Sunday, February 28, 2010

New Book on "Helmira" Prison Camp

Pointe Coupee soldier inspires book

In a Memorial Day 2006 ceremony, author Diane Janowski places soil from Pointe Coupee Parish on the grave of Confederate soldier Michel Fortlouis in Woodlawn National Cemetery in Elmira, N.Y. Janowski said the story of Fortlouis, who died in the Elmira camp for prisoners of war, inspired her to write a book about some of the nearly 3,000 soldiers who died in captivity during the winter of 1864.


An Elmira, N.Y., writer and photographer credits the story of a Pointe Coupee Parish Confederate soldier for inspiring her to write a new book about an infamous Civil War prison camp in her hometown.

Michel Fortlouis, a member of the Pointe Coupee Artillery, had the misfortune of being captured near Clinton in 1864 and sent to the Elmira facility, where he became one of the 2,963 Confederates who died there in captivity. Confederate soldiers named the camp “Hellmira,” according to a history of the prison on the city of Elmira’s Web site.
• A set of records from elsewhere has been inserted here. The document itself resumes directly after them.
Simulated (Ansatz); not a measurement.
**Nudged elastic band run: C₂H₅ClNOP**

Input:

Diane Janowski said she mentioned the prison camp when she and fellow photographer Allen C. Smith visited with New Roads historian Brian Costello several years ago.
“I just started asking him if he knew anybody who was captured and brought up here. He thought there was one, Mr. Fortlouis, and I just started doing research on him,” Janowski said.
Costello, who has written extensively on Pointe Coupee history, said he was aware of Fortlouis but had not done any research on him or his two brothers who served in the Civil War.
He said his grandmother had a cousin who married into the Fortlouis family, but no one by that name now lives in the parish.

Before she returned to Elmira, Janowski scooped up some Pointe Coupee cane field soil and eventually took it to Woodlawn National Cemetery in Elmira. “It was powerful. Right after I talked to Brian, I scooped up some dirt because I wanted some to put on his (Fortlouis) grave the next time I was there. It was Memorial Day, 2006, and I had my own little ceremony right here in Elmira. It was just a personal little ceremony, but still it was very meaningful,” she said.
Using Internet sites, Janowski was able to find more information about Fortlouis. “He was pretty well documented, so he was pretty easy to track. I didn’t do a lot of genealogy on him because I just wanted to know how he got from there to here,” she said.

Fortlouis and his brothers enlisted in June 1861 and served in the siege of Vicksburg. His unit then joined the Army of Tennessee, which was active in the Atlanta campaign, Janowski said.
Union troops captured Fortlouis on Aug. 20, 1864, in Clinton. He was sent to Ship Island, Miss., in October of that year, and transferred to Elmira Prison about a month later. He died 10 days after his arrival. “I believe he deserted. He went missing about the time of the siege of Atlanta, and he was reported AWOL,” Janowski said. “Just recently I read that they sort of knew he was over in Clinton, and somehow they must have picked him up as he was walking back to New Roads.”

Although Fortlouis inspired the book, and Janowski found out as much as she could about him, she also expanded her research to talk to descendants of other Confederate soldiers sent to the camp. The result is her book, “In Their Honor: Soldiers of the Confederacy — The Elmira Prison Camp,” published through New York History Review Press.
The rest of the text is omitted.